Hello everyone,
Overall running the Wikipedia-OpenStreetMap server on the toolserver
cluster (in particular on server Ptolemy) has worked reasonably well and
hasn't needed too much maintenance attention recently anymore. It also
seems to have handled serving map tiles to the OSM-gadget in various
Wikipedia's including the German, Spanish and Russian Wikipedia amongst
others pretty well and more recently also WIWOSM.
However, there remain a number of issues that have never been resolved
entirely satisfactorily on Ptolemy
1) There is still a memory leak in tirex-master as well as a creep in
CPU usage over time. This has to some degree been solved by simply
restarting Tirex every 12 hours in a cron job, very much limiting the
scope of the memory leak and to a lesser degree also the CPU usage
creep. This however means that the request queues are dropped every time.
2) The socket between tirex and mod_tile / render_list always gets
closed before the the successful acknowledgment can be sent from tirex.
This means the requester can't tell if the rendering was successful. In
mod_tile this results in returning http 404 errors for tiles that need
rendering, instead of returning the tiles that were rendered on the fly.
In render_list I got around the issue by simply always assuming the
render request was successful and reconnecting to the socket for each
request.
3) The socket between tirex and mod_tile / render_list refuses
connection for a (random) subset of connection requests. This results in
quite a number of rendering requests from mod_tile being dropped as it
can't connect to the tirex socket. In render_list, I could again work
around the problem by sleeping for n seconds and then retrying the
connection until it eventually succeeds.
4) The performance of postgresql is still below what can be expected
from the server of the specs of Ptolemy. While clustering the rendering
tables by the geometry column several months ago brought up the
performance to a level that it can now more or less keep up with the
limited re-rendering load put on the server from Wikipedia, low-zoom
rendering is still exceptionally slow. Also it can barely keep up with
replication from the OSM servers, and not infrequently drops behind
during busy times. Other servers with much slower I/O performance on the
other hand seem to have no problem keeping up with diff-imports.
Non of these issues are directly critical, but would be nice to solve.
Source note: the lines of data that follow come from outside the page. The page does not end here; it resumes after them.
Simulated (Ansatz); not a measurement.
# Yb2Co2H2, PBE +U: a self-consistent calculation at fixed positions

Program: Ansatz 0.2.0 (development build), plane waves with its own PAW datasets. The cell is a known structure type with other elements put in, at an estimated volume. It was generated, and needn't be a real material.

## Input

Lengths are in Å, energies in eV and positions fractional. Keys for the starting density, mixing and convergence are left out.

Next to the OpenStreetMap server hosted by the toolserver, the wikimedia
foundation is planning on hosting their own OpenStreetMap tile-server,
at least for the mobile wikipedia client, but presumably also for
inclusion in the "standard" wikipedias that are currently served by the
toolserver. If I understand correctly, they have already purchased the
hardware and are awaiting provisioning until somewhat can puppetize the
OSM tileserver rendering stack.
Secondly, if I understand it correctly, the toolserver cluster is slowly
moving back from Solaris to Debian.
Now with the OpenStreetMap switch of license from CC-BY-SA to ODbL for
the raw map data soon to be completed. (The database has now mostly been
purged of data for which the OSMF did not get permission to relicense),
my understanding is that the OSMF will likely recommend everyone to do a
fresh import of a new ODbL licensed planet for legal purposes, rather
than to apply the soon to be ODbL licensed diffs to a base CC-BY-SA
database.
One question is, would this forced full re-import of the OpenStreetMap
database, which last time took approximately 4 days, be a good
opportunity to change things in the setup? For example could this be
used to migrate from Solaris to Debian? Some of the above mentioned
issues might be solved by a change of OS. Furthermore, it should be
easier and better tested to upgrade the OSM rendering stack.
Unfortunately key components in Debian Squeeze appear to be quite old,
including postgres with version 8.4, mapnik with version 0.7 and the
boost library (which would be necessary to compile mapnik 2.0) (They are
sufficiently recent in Debian Sid, or Ubuntu 12.04), so that they would
likely need back ports of self compilation.
However, an issue is that ptolemy is in productive use in several key
wikipedia's serving the map tiles. So a replacement would be necessary
before being able to take it down for upgrades. At least for the tiles
(I am not sure what the requirement is for WIWOSM), the main issue is
serving tiles. (Re-)rendering would be suspended for several days anyway
during an import. If I understand it correctly, the tiles are currently
stored on the toolserver SAN. All that would be needed would be a apache
webserver with mod_tile installed.
So the main question is, would this be a good time to change things? Are
there any other problems / issues that need fixing or improving? Or
should we simply re-import a fresh ODbL planet into the existing setup,
once the license change has completed?
Kai